Robert L. Bryant  \\
Department of Mathematics \\
Box 90320 \\
Duke University \\
Durham, NC  27708 \\
{\tt bryant@math.duke.edu} \\

 $\,$

Eric Sharpe \\
Department of Physics \\
Box 90305 \\
Duke University \\
Durham, NC  27708 \\
{\tt ersharpe@cgtp.duke.edu} \\

 $\,$

\end{center}

It was recently pointed out by E. Witten that for a D-brane
to consistently wrap a submanifold of some manifold, the normal
bundle must admit a $\mbox{Spin}^c$ structure.  We examine this
constraint in the case of type II string compactifications with vanishing
cosmological constant, and argue that in all such cases,
the normal bundle to a supersymmetric cycle is automatically $\mbox{Spin}^c$.

\begin{flushleft}
December 1998 
\end{flushleft}

\newpage

\section{Introduction}

It was recently pointed out by E. Witten \cite{ed1,ed2} that for a D-brane to
consistently wrap a submanifold of some manifold, the normal
bundle must admit a $\mbox{Spin}^c$ structure.
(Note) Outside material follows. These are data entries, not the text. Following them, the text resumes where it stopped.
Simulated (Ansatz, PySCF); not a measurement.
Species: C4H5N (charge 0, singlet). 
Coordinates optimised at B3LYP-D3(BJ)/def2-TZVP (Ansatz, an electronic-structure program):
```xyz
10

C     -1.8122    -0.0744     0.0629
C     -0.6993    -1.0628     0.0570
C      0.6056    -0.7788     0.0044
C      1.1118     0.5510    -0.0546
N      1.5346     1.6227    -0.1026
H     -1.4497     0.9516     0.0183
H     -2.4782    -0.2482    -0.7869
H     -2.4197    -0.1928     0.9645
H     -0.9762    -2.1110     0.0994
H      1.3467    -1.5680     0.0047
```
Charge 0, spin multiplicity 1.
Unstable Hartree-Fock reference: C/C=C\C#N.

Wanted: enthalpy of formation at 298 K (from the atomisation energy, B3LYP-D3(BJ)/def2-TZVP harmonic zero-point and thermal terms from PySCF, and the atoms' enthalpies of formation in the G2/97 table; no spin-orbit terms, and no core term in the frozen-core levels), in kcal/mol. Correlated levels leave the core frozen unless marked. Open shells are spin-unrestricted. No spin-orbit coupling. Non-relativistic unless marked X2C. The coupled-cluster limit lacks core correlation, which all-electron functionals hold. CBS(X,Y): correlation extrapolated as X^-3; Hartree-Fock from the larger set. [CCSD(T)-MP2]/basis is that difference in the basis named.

For type II string compactifications of vanishing cosmological constant,
other conditions for a consistently wrapped D-brane were worked
out several years ago \cite{bbs,bsv}.  

In this technical note we shall argue that that for compactifications 
of vanishing cosmological
constant, the $\mbox{Spin}^c$ constraint is redundant,
that the conditions previously known for supersymmetric cycles
always imply 
that the normal bundle admits a $\mbox{Spin}^c$ structure.


What are the options?
In a Calabi-Yau, D-branes can be (supersymmetrically)
wrapped on complex submanifolds
and on special Lagrangian submanifolds \cite{bbs}.
In a $G_2$ holonomy 7-manifold, D-branes can be wrapped on
associative (3-)submanifolds and coassociative (4-)submanifolds \cite{bsv}.
In a $\mbox{Spin}(7)$ 8-manifold, D-branes can be wrapped on
Cayley (4-)submanifolds \cite{bsv}.



In each case, a supersymmetric cycle corresponds to a calibrated
submanifold.  Recall \cite{mcthesis,hl} a calibration is a closed $p$-form 
$\phi$ on
a Riemannian manifold $M$ such that $\phi$ restricts to each tangent
$p$-plane to be less than or equal to the volume form of that $p$-plane.
Oriented submanifolds for which $\phi$ restricts to be equal to the Riemannian
volume form (with respect to the induced metric) are said to be
calibrated by the form $\phi$.  

Calibrated submanifolds have an orientation,
so, as the ambient space is oriented, we know that the structure
group of the normal bundle to a calibrated submanifold is
$SO(n)$, as opposed to $O(n)$.  
Thus, it makes sense to ask whether the normal bundle
admits a $\mbox{Spin}^c$ structure, or even a $\mbox{Spin}$ structure.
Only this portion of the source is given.